I have my own film clips and recordings. I have notes and questions. So many questions. “Do you want to ask me anything today?”, she often offers as I am about to sit. We begin at random, and then I notice the fascinating patterns of her life.

The heaves and sighs of an anxious Lebanon and the lulls in between. My mother’s wedding in Nabatieyh down south in 1954. A pleasant, ululation-free affair because my father wouldn’t allow it. Silly man, he thought it silly, she said. The two shirts, two pants, and two pairs of shoes he owned when they were first married. The very quick pace of his career and the riskiness of his politics. The burden on her. The house in Hazmeyyieh and the start of the lifelong friendship with the Farahs. The cool evenings with my father on the tramway going to this sea front café or that. The 1956 earthquake and the neighborhood’s escape to the corniche when she was pregnant with Raghida. The 1958 civil feud and escape from Hout Street in Ras al-Nabe’ when she was pregnant with Fadi. The coup on the eve of 1962 and ensuing death sentence against my father when she was pregnant with me. The escape to Jordan in October when I was five months old. The June 1967 War and escape to Beirut from Amman in May when she was pregnant with Iman.

Altaf on her wedding day, 1954

Pregnancies, calamities, and escapes. A short story. A long one. An enchanted life, otherwise?  I am sure she cursed the day at the time, as I would have, no doubt. But when she remembers now, it all sounds so matter of fact.

The family after the escape to Jordan, 1962

At one point towards the end of the documentary, Birkin sits as reels of the past play against her face and the wall behind her. They are from the early ‘70s. Her eldest daughter, Kate, from her first husband John Barry, plays and laughs, her blond hair fluttering. She died in 2013 at the age of 46. Birkin had often referred to Kate earlier in the documentary. But as she looks at the images, she suddenly needs to turn away. This, she couldn’t bear.

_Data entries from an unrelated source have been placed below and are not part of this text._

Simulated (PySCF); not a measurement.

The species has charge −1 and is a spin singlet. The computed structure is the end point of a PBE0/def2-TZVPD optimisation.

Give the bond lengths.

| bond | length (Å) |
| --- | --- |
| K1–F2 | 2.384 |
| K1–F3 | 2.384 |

There are times when my mother stops in mid-conversation just for a minute. Which shard of yesterday, I wonder, is inducing the momentary quiet to her thoughts.

****

On Another Note

Walter Isaacson’s biography of Elon Musk is out, and so are the knives. The Guardian’s Gary Shteyngnart has a mean sense of humor, so, of course, we have to share it:

So who or what is responsible for Elon Musk? “Growing up in South Africa, fighting was normal,” Musk says, and there’s a whiff of desperate masculinity floating through the book, as rank as a Pretoria boys’ locker room. It is not a coincidence that the back jacket features a fully erect penis (some may argue it is actually one of Musk’s rockets, but I remain unconvinced)…

When you are as messed up as our hero, there is a lot of psychological work to be done to stop the downward spiral, work more boring than building a rocket. Work even more boring than this book.